Writing Extensions: Sources, Sinks, and Kernels

How to extend runex's capability/channel edge without editing the core. This is the authoring guide for Python-side extensions:

inbound channels: DataSourceSpec
outbound channels: SinkSpec
effect helpers: KERNELS

If you are modeling business rules in .scm, read ontology-authoring.md instead. This doc is for the Python code that sits outside the pure ontology and bridges to the outside world.

TL;DR

Drop Python files into:

text

~/.runex/extensions/
  kernels/
    my_kernels.py      # KERNELS = {"name": fn, ...}
  sources/
    my_source.py       # SPEC = DataSourceSpec(...)
  sinks/
    my_sink.py         # SPEC = SinkSpec(...)

Then open runex normally:

python

from runex.ontology import Ontology

o = Ontology.open("data/data.db")   # discovers kernels and channel specs
man = o.manifest()

What becomes visible:

manifest().data.kernels
manifest().data.datasources
manifest().data.sinks

What does not happen automatically:

a SinkSpec is only discoverable at open() time
the configured sink instance still must be registered on the engine with o.register_sink(...)

Mental model

runex's core owns capabilities, not channels.

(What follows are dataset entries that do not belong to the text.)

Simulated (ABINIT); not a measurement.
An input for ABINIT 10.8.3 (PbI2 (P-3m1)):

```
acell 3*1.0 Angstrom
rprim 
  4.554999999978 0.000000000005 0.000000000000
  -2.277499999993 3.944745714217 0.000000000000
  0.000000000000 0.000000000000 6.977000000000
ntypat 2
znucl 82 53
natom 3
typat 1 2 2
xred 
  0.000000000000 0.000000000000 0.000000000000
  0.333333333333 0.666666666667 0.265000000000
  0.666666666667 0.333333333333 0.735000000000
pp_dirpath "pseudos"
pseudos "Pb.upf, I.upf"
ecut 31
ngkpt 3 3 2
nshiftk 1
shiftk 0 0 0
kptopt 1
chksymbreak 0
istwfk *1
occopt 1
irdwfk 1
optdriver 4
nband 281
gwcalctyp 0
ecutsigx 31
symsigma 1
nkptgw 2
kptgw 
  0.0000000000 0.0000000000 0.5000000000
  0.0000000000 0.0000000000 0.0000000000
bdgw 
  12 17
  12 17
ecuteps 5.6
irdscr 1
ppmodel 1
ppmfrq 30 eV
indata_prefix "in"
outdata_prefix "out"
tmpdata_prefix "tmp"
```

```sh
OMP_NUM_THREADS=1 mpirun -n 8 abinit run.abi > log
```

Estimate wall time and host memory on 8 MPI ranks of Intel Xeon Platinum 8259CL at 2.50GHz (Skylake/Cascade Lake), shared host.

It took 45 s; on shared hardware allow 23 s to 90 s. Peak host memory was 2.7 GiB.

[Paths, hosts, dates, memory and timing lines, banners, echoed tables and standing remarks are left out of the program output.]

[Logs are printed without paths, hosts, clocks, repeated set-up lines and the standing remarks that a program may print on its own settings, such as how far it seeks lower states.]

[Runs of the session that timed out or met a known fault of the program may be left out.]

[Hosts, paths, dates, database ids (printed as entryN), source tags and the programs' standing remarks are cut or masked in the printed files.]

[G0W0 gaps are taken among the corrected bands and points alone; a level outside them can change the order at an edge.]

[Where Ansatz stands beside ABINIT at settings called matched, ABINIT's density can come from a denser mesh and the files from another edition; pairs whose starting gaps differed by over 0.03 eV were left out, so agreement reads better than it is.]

A capability is a generic power such as file I/O, HTTP, sqlite, or subprocess. The core sanctions and injects it.
A channel is one concrete external system built on top of those powers: an Obsidian vault, a WeChat export, a NocoDB table, a future Notion workspace.

The split is strict:

channel modules declare requires=("file", "http", ...)
the registry injects capability handles into the channel's _factory
channel code performs zero direct I/O outside those handles

That is the seam enforced by tests/test_capability_seam.py.

Trust boundary

Extension discovery executes Python from ~/.runex/extensions/{kernels,sources,sinks}.

That is safe only under the current single-user-local trust model: the extension directory must be owned by the same principal as the .db. Do not point a shared or hosted deployment at an extension directory you do not control.

See architecture.md and roadmap.md for the architectural rationale.

Discovery contract

The loader scans *.py files in each bucket, skipping files whose names start with _.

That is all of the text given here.